Homeowners are clinching rock-bottom rates, too, and are saving tens of thousands of dollars by refinancing.
Average mortgage rates skid to new record low
Mortgage rates dropped to an average 3.15% for a 30-year fixed-rate home loan in the week ending May 28, down from the previous week's 3.24%, Freddie Mac reported on Thursday.
"The 30-year fixed-rate mortgage has again hit the lowest level in our survey’s nearly 50-year history, breaking the record for the third time in just the last few months," says Sam Khater, Freddie Mac's chief economist.
The survey rates come with an average 0.7 point. Last year at this time, the typical rate on a 30-year fixed mortgage was a steeper 3.99%.
The benchmark mortgage rate hasn't gone any higher than 3.33%, on average, since the beginning of April, and Freddie Mac predicts rates will stay low throughout the year. The firm is forecasting that 30-year mortgage rates will average 3.3% during 2020, way down from last year's 3.9%.
But researchers at Realtor.com have predicted that average rates "may slide under 3% by the end of the year," and some sub-3% rates are already out there. You just have to know where to find them.
Brand-new research from LendingTree has found different lenders can offer the same borrower rates that vary by 1 full percentage point or more, but if you shop around you can reduce your total interest costs by up to $52,000.
Homebuying is on the rebound
Tumbling mortgage rates are drawing out hunkered-down homebuyers: Khater says demand for mortgages to buy homes has made a "remarkable turnaround given the sharp contraction in economic activity."
The Mortgage Bankers Association reported Wednesday that applications for purchase loans jumped 9% in the week ending May 22 and have grown 54% since early April.
As low rates heat up the housing market, multiple offers and escalation clauses are starting to occur again, says Corey Burr, senior vice president with Sotheby's International Realty in Chevy Chase, Maryland. A buyer who submits an offer with an escalation clause expresses a willingness to go higher if someone else offers more.
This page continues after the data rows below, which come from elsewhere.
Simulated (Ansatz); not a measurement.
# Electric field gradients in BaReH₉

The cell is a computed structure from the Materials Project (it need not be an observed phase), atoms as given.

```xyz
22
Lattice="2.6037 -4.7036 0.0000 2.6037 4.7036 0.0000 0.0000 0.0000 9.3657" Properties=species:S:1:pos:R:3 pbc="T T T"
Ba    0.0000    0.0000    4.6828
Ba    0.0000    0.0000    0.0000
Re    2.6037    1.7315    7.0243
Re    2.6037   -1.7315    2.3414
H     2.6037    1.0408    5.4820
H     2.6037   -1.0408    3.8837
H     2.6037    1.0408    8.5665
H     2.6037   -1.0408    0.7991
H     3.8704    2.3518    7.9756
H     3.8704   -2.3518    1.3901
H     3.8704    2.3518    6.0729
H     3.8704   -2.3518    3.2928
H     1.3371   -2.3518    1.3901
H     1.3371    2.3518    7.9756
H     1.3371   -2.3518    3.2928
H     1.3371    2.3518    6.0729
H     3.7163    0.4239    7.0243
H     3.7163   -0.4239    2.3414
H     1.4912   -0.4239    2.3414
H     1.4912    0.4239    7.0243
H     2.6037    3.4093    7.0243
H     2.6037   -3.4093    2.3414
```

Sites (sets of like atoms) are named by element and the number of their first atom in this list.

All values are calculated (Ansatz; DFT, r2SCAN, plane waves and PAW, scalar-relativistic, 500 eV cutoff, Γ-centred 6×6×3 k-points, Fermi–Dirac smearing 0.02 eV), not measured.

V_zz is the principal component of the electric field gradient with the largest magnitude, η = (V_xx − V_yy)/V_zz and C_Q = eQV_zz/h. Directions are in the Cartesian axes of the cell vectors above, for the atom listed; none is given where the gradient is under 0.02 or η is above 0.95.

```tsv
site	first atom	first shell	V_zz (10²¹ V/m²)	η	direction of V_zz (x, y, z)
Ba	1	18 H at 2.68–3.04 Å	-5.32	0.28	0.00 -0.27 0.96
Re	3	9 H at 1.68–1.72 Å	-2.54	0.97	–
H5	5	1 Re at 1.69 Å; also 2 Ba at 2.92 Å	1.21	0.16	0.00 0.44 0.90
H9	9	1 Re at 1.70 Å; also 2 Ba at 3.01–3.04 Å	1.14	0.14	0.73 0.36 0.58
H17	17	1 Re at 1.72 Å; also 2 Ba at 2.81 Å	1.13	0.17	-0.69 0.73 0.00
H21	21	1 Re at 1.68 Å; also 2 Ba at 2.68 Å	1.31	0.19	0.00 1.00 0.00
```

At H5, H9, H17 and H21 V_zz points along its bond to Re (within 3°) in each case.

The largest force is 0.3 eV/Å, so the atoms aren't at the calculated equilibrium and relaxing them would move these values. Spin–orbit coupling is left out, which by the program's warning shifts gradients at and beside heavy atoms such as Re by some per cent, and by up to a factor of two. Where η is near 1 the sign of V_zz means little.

Real estate brokerage Redfin reports its agents were drawn into bidding wars with 41% of the offers they wrote during a recent four-week period. One Redfin agent in the Seattle area said a suburban home that hadn't been updated since the 1960s drew 24 offers.
Meanwhile, homeowners are refinancing into cheap mortgage rates to chop down their monthly payments and interest costs. With so many Americans swapping out their mortgages, Khater notes that the average refi loan size has fallen by $70,000 this year.
"This means a broader base of borrowers are taking advantage of the record low rate environment, which will benefit the economy," he says.
Other mortgage rates this week
Rates on other popular types of mortgage loans also have dipped, according to Freddie Mac.
The average for a 15-year fixed-rate mortgage has dropped to 2.62%, from 2.70% the previous week, the survey says. Fifteen-year loans are a popular refinance option and were averaging 3.46% one year ago.
Rates on 5/1 adjustable-rate mortgages are down, too. Those loans are commonly known as "ARMs" and have rates that are fixed for five years and then can adjust up or down every year.
ARMs are currently being offered at an initial rate of 3.13%; the average a week earlier was 3.17%.
At this time last year, the starter rates on those mortgages were averaging 3.60%.